Quoted hereunder, for your information, is a resolution of the Third Division of this Court dated FEB 9 2004 .

A.M. No. MTJ-02-1447 (Trifon Feria vs. Judge Lavezares C. Leomo.)

This is an administrative complaint filed by Trifon Feria against Judge Lavezares C. Leomo of the Municipal Trial Court (MTC) of San Felipe, Zambales, for ignorance of the law and grave abuse of authority relative to Civil Case No. 427 entitled "Trifon Feria vs. Rizalina Baguilat" for forcible entry, preliminary mandatory injunction and damages.

The facts follow.

On January 26, 1999, complainant Feria filed a complaint for ejectment against Rizalina Baguilat before the MTC of San Felipe, Zambales.

In a decision dated July 27, 2000, respondent Judge Leomo dismissed the complaint on the ground that it was filed prematurely in the MTC without passing through the Lupon Tagapamayapa (Lupon).Nevertheless, Judge Leomo ordered the defendant to pay plaintiff (herein complainant Feria) the amount of P20,000 as attorney's fees, P5,000 as litigation expenses and P20,000 as exemplary damages:

WHEREFORE, let this case be DISMISSED further requiring the defendant to pay the amount of P20,000 as attorney's fees, P5,000 litigation expenses and to pay the plaintiff the amount of P20,000 as exemplary damages.

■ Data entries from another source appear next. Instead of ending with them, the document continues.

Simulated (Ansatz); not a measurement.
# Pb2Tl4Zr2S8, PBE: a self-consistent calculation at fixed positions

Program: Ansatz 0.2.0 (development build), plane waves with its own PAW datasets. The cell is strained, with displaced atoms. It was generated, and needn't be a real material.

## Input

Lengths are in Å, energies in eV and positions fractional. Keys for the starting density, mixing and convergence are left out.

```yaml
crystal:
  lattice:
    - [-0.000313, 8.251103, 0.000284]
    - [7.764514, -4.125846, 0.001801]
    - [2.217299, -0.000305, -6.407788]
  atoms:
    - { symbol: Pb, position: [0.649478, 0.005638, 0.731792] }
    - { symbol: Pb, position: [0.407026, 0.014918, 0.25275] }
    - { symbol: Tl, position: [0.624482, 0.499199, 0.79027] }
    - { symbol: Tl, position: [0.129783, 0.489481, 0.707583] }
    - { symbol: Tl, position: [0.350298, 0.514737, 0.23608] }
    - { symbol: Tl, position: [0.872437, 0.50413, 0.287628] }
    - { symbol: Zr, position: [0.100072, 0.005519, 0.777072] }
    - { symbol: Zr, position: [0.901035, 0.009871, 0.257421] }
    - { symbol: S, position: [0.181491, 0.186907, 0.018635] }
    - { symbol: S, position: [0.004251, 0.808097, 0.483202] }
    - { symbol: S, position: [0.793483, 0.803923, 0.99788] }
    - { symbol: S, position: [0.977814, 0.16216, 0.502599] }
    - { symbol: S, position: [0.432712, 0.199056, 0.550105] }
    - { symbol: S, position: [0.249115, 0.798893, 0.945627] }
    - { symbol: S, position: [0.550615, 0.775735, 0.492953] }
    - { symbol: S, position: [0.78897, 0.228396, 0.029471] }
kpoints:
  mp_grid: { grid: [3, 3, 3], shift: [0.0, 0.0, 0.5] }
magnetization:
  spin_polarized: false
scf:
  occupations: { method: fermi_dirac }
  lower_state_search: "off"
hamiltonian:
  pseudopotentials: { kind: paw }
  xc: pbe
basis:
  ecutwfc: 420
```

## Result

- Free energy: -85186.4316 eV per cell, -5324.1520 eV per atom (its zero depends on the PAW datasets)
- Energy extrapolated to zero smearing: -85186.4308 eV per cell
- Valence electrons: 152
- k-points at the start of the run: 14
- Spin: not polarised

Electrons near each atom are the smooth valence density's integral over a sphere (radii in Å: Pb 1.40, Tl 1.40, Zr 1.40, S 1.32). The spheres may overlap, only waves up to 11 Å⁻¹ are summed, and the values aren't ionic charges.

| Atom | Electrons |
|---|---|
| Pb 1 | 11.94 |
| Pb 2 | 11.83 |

Neither party appealed the decision, hence the same became final and executory. Thereafter complainant Feria filed a motion for execution but he was informed that respondent judge would be issuing a new order.

On September 14, 2000, complainant received an order dated September 8, 2000 altering the dispositive portion of the July 27, 2000 decision so as to change the word "defendant" in the dispositive portion to "plaintiff, and vice-versa.

Complainant now asserts that respondent judge erred in issuing the aforesaid order considering that the latter already lost jurisdiction over the case after the decision became final. Moreover, he contends that the dismissal of the case based on premature filing (without passing the Lupon) was erroneous because, as alleged in his complaint, the parties resided in different municipalities, hence exempt from the requirement of prior conciliation before the Lupon.

In his Comment, respondent judge claims that:

a.he acted in good faith when he issued the order correcting the dispositive portion of his decision;

b.the court still ha(d) jurisdiction over the case inasmuch as there (was) no entry of judgment or final order which determine (d) the date of the finality of the judgment. In fact, complainant filed on September 27, 2000, a notice of appeal before the Regional Trial Court (RTC) on the ground that the decision was contrary to law and jurisprudence;

c.the alteration was made in order to conform to the evidence presented by the parties and to rectify an error committed by the court's typist.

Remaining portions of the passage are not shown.